[RFC v2 4/4] ARM: keystone: dma-coherent with safe fallback

Tue Jun 7 05:55:05 PDT 2016

On Tue, Jun 07, 2016 at 01:32:48PM +0100, Russell King - ARM Linux wrote:
> On Tue, Jun 07, 2016 at 11:01:43AM +0100, Mark Rutland wrote:
> > So, if we codify the dma-coherent semantics as only matching the working
> > case today, then it becomes consistent and independent of kernel
> > configuration, and we can add properties to cater for the other cases,
> > independent of kernel configuration.
> 
> That's where our points of view differ.  You claim that it becomes
> independent of the kernel configuration.  I'm saying that's total
> rubbish, because it's dependent on the kernel setting the CPU page
> tables up as it does today.

The key point is that *description* of the requirements for coherency
becomes independent of kernel configuration. Yes, whether or not a
kernel can support those depends on the configuration.
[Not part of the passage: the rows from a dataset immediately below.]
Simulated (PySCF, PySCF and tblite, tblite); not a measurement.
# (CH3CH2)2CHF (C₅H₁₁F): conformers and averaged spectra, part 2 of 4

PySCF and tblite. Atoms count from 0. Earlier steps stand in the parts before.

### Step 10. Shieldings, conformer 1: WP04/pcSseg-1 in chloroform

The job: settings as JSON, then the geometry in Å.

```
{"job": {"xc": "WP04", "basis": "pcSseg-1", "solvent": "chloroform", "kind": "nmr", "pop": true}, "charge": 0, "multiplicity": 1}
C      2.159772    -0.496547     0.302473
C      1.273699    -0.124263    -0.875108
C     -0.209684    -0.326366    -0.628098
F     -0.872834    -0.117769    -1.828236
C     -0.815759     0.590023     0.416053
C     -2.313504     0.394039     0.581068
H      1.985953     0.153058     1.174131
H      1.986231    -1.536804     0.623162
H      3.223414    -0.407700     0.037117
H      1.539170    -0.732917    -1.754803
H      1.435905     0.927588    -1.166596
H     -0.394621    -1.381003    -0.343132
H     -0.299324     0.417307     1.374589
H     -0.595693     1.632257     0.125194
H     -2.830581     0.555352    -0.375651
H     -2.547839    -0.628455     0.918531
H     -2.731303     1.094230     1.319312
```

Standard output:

> If we set them up differently, then it doesn't work so well.  This
> is evidenced by Marvell Armada uniprocessor platforms, where they
> are DMA coherent provided that the S bit is set.  However, because
> they are uniprocessor platforms, the kernel sets the page tables up
> with the S bit clear.  That means that the kernel configures the
> system in a way which results in it being non-coherent.
> 
> So here, we have an example of why your position is actually incorrect.
> dma-coherent does *not* give a "consistent and independent of kernel
> configuration" property - it's inherently tied to how the kernel has
> setup the page tables.

Sorry, but that is not quite what I said.

I said that if you read dma-coherent as specifying *the requirements*
for coherency (i.e. "coherent iff Normal, Inner Shareable, Inner WB
Cacheable, Outer WB Cacheable"), rather than specifying that there is
coherency given some unspecified requirements, then it is possible to
use it in a manner which is consistent and independent of kernel
configuration. If the kernel uses memory attributes that don't meet
those requirements, it can know that the device cannot be used in a
coherent manner.

If we take that stance, then we can cater for other requirements (e.g.
Outer Shareable on Keystone) by having properties to specify those
requirements (e.g. dma-outer-coherent). The tricky part is how the
kernel decides how best to use that information, but that is a problem
regardless.

> > > For example, if you clear the shared bit in the page tables on non-LPAE
> > > SoCs, devices are no longer coherent.
> > 
> > Yes. This is a problem, but one that we already face. If we clarified
> > the semantics as above, we would know that the device is simply not
> > coherent.
> 
> How?  We would need to introduce some flag which is passed from the
> architecture code into the OF code to disable the effect of dma-coherent,
> making of_dma_is_coherent() return false if the S bit is clear.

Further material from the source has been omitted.